Wait a minute!  Look at Fuji: 12,365, a natural memory device built right into it – 12 and 365, the number and months in a year and the number of days in a year.  (I’ve never forgotten the height of Fuji since I first saw that.  How could I?)

Then I put Fuji and Adams side by side: 12,365 and 12,326 – a 39-foot difference, practically no significance at all.  Look again at Adams: the digit sequence is almost the same as Fuji, and four of the five digits are indeed the same.  Move the 6 to the right and stick in a 2; it boils down to the last two digits, and one unchanged and moved to the right.  Only the 2 is new.  So if I could retrieve Fuji (and who couldn’t?), Adams was duck soup.

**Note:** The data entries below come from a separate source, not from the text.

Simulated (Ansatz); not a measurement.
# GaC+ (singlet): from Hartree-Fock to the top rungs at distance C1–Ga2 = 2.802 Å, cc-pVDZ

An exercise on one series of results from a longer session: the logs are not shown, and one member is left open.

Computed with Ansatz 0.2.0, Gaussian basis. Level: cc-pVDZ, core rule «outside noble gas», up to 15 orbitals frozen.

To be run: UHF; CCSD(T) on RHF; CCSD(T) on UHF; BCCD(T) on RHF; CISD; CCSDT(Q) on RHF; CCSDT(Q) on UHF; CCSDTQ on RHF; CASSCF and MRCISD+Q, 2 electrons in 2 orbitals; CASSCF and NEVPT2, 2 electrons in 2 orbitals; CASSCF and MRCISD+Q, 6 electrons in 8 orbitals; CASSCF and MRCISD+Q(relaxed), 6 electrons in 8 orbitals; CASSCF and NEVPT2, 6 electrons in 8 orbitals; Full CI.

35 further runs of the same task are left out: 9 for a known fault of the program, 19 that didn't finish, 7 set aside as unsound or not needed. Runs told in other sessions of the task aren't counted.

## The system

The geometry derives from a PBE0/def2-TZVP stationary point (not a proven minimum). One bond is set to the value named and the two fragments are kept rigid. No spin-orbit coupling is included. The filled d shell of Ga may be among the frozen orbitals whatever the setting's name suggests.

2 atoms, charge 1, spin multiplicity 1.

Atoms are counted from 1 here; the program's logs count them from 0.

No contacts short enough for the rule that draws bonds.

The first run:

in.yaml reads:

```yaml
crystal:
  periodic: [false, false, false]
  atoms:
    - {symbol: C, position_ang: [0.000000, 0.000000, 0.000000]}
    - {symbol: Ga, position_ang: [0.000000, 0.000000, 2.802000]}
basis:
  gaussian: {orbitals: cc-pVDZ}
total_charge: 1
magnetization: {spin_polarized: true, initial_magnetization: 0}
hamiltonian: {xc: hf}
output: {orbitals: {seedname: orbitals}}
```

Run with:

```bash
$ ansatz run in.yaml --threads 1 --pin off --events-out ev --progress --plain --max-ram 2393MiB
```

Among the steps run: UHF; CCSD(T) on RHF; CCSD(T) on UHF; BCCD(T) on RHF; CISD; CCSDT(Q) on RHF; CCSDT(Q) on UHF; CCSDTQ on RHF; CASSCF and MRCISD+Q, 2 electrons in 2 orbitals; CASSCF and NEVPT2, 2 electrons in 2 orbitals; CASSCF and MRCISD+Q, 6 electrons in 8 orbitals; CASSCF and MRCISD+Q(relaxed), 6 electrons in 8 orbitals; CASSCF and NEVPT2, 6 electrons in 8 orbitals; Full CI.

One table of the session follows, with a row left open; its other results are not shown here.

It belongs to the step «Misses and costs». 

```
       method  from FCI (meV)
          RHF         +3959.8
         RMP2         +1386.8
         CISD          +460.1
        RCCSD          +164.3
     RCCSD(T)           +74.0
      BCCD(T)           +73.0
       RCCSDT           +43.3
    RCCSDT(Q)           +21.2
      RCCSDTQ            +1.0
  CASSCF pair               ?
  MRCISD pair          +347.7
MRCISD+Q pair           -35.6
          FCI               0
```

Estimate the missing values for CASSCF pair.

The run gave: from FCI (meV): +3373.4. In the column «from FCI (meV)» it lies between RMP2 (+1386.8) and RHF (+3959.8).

Now look at Hood: 11,245, about 1,100 feet less than Adams or Fuji.  That a good look at the digits: 1, 1, and 2, then doubled to 4, plus one for a 5 – 11,245, a nice pattern of digits.

280px-View_of_Mount_Diablo_and_CA_Highway_24_from_Lafayette_HeightsAs you can see, Diablo doesn’t come up to even half the elevation of the least of the others.  It’s about one-third the height of Fuji or Adams.  And look at the digits.  Three-eight, four-nine; 3-8, 4-9.  Take the digits of the 38 and add 1 to each: 49.

Continuing to play, I remembered that I had backpacked on Adams. Looking north I could see Rainier.  Hood could be seen to the south.  You go “up north” and “down south.”  Rainier is “up” and higher.  Hood is “down” and lower.  Rainier is about 2,100 feet higher than Adams.  Hood is about 1,100 feet lower.

Get Involved

Your senses are a powerful aid to connecting up the bits and pieces. 

When you try to recall something, summon where you were, the setting, and all sorts of support you didn’t even realize becomes available.  So, draw pictures, get the feel, whatever senses you can throw into the mix.  Here’s a drawing we put into Get Your A Out of College to show how you could do this.  But there are all sorts of ways to connect up the pieces.  Be my guest.

Rainier

 

 

 

 

 

 

 

 

 

 

Look what happened.  Merely by playing, messing around, I began building relationships.  Starting with Adams as the kingpin, I was able to retrieve all the other elevations or come close enough to get them all correct on a multiple-guess test.

No one has yet nailed for sure  what the process really is that stored this information for me, but we do know some of the circumstances that accompany such good storage.

Footnote: 

Guess what happened to me while I was storing trivia?  I started getting interested in mountains, especially all those beautiful volcanic mountains that dot the drive from California to Canada. In fact, I’ve spent days and days on some of them and the theme picture for this website is Mt. Shasta. That’s education — so different from schooling!

In my next post I’ll point out some of these natural aids to memory.

 

Your Powerful Natural Memory

Natural Memory – on Purpose:

OLYMPUS DIGITAL CAMERA

Get Your A Book

 

 

 

 

 

 

●  BE RELAXED

●  MESS AROUND

For the unnatural process of storing and recalling trivia – in classrooms or offices,

USE  INTELLIGENT MNEMONIC STRATEGIES

Why It Works

When you’re stressed out, it’s hard to learn.  Learn the way a little kid does.  It’s child’s play.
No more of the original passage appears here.